This is the mail archive of the
gcc@gcc.gnu.org
mailing list for the GCC project.
Re: Query on UTF-32 encodings for letters
Paul Koning wrote:
"Robert" == Robert Dewar <dewar@adacore.com> writes:
Robert> Paul Koning wrote:
>> Then take i, which upcases to I with dot. Turkish has i with and
>> without dot, and the dot is preserved when you change case (in
>> either direction).
Robert> Yes, and that's fine, both lower case i with dot and lower
Robert> case i without dot fold upper case to capital I (without
Robert> dot), and so all three are equivalent in identifiers.
That's wrong for Turkish.
This does indeed show that case conversion is locale dependent.
But case equivalence in Ada identifiers cannot be locale dependent.

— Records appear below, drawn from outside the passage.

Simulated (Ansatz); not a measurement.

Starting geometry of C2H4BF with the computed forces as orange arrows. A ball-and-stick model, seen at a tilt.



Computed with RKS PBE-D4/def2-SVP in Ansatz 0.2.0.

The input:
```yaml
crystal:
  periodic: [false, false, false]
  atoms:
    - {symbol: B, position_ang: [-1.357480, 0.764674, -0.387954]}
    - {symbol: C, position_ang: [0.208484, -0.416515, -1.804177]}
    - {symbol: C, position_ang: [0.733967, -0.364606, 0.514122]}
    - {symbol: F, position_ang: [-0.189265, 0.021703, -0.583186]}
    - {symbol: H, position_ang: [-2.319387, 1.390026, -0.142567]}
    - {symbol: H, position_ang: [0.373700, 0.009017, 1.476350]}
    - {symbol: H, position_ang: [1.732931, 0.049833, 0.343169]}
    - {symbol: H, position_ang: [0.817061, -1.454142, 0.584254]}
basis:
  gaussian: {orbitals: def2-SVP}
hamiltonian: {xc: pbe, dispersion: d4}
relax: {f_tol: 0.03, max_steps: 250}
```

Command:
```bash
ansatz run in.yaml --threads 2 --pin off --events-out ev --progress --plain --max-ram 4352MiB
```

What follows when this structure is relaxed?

So Ada is wrong for Turkish, and there is no practical way to make
it right. Of course there can be a local character set available
for Turkish Ada programmers (GNAT already implements several
localized identifier character sets:
@item 1
ISO 8859-1 (Latin-1) identifiers
@item 2
ISO 8859-2 (Latin-2) letters allowed in identifiers
@item 3
ISO 8859-3 (Latin-3) letters allowed in identifiers
@item 4
ISO 8859-4 (Latin-4) letters allowed in identifiers
@item 5
ISO 8859-5 (Cyrillic) letters allowed in identifiers
@item 9
ISO 8859-15 (Latin-9) letters allowed in identifiers
@item p
IBM PC letters (code page 437) allowed in identifiers
@item 8
IBM PC letters (code page 850) allowed in identifiers
@item f
Full upper-half codes allowed in identifiers
@item n
No upper-half codes allowed in identifiers
@item w
Wide-character codes (that is, codes greater than 255)
allowed in identifiers))
But the point is that the standard rules cannot be locale
dependent, so some choice has to be made. Basically there
were two approaches:
1. Don't allow any case equivalence for wide characters used in
identifiers (this is the way the -gnatiw switch in GNAT Ada 95
mode works).
2. Allow best-possible case mapping, understanding that it will
be not quite right in some cases.
I would have chosen 1 (as I said, this is what I did choose :-)
The Ada Committee (in all its wisdom) has chosen approach 2.